Schedule 1 is a specific response to the demutualisation of NIB last year and of MBF this year. The object of this schedule is to provide capital gains tax relief for private health insurance policyholders who receive a cash payment when their insurer demutualises. When an insurer demutualises, the accumulated surplus from the fund is distributed to existing members of that fund, and policyholders receive a share of the profit. When this happens, though, the recipients of this profit are subject to capital gains tax. Schedule 1 is a very sensible measure because it exempts the recipients from capital gains tax. This is entirely appropriate as those people who have invested in their own health cover should not be slugged with additional capital gains tax. Unlike the Labor government, which seems intent on dismantling private health insurance, we in the coalition actually support people who have private health cover and the private health insurance industry more generally, and thus we are pleased to support this schedule.

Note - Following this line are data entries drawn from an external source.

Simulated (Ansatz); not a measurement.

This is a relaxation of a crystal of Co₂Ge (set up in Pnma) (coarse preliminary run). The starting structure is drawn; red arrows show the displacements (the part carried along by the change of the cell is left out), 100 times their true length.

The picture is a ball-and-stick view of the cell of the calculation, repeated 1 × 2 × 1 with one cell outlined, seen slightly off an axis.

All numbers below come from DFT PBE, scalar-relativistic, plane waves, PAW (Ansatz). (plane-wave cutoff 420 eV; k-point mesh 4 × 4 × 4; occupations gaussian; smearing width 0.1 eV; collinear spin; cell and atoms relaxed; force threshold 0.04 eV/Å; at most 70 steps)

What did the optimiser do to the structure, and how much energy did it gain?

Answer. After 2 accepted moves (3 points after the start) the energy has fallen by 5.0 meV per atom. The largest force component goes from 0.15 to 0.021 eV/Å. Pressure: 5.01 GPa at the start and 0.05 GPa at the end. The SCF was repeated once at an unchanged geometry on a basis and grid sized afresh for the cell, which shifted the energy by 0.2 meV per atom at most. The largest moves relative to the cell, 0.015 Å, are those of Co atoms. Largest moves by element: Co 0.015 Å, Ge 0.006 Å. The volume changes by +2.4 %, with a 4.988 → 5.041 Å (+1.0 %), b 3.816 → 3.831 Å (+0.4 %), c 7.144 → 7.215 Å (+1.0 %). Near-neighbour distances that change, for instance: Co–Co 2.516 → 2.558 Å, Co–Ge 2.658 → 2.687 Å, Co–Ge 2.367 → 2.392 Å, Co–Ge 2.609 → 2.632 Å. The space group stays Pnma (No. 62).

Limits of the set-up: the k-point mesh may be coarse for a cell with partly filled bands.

Schedule 3 of this bill is, as I said, a non-controversial administrative measure. It makes relatively straightforward and minor changes to existing tax laws to promote their intended operation and clarification and it does have the coalition’s support. We are, however, opposed to schedule 2 of this legislation as, in our very firm view, it is a regressive step in tax law that does not have either community or industry support. I foreshadow that I intend to move an amendment during the Committee of the Whole to excise schedule 2 of this bill so that the Senate will be able to quickly pass schedules 1 and 3 whilst also having the opportunity to consider the merits of schedule 2 in a separate measure at a later stage.

Schedule 2 to this bill amends schedule 2F to the Income Tax Assessment Act 1936. Schedule 2F of the act deals with trust loss measures. Basically, the trust loss measures prevent the transfer of tax benefits on the recoupment of a trust’s tax losses to persons who did not bear the economic loss when it was incurred. Family trusts are considered as accepted trusts for the purpose of the trust loss rules and measures in schedule 2F. To be eligible to be a family trust, the trustee must make a family trust election in respect of an individual—the so-called test individual. When a family trust election is made, distributions can be made to the family group without penalty tax, which is currently imposed at the top marginal tax rate of 46.5 per cent.

The object of this schedule is to limit the definition of lineal descendants of the test individual or of the test individual’s spouse and remove the ability for a family trust to make a one-off variation to the test individual specified in a family trust election. This measure seeks to reverse the changes made last year by the former coalition government. The amendments made by the coalition government reduced the restrictions and compliance burdens placed on small business, farmers and professionals who use family trusts for legitimate purposes, including asset protection and business succession planning.

Last year the changes received widespread support within the community, although they were opposed by Labor, who it seems retain some sort of ideological objection to family trusts. By seeking to reverse the coalition’s amendments the government will substantially increase the compliance burden on all those small businesses, farmers and professionals who use family trusts for legitimate purposes. The coalition notes that the increased compliance burden that these people will have to bear is very much the unintended but inevitable consequence of this schedule. It is because of the increased compliance burden, for apparently little gain to the revenue, that the coalition opposes the changes to the definitions of ‘family’ and ‘lineal descendants’ in a family trust.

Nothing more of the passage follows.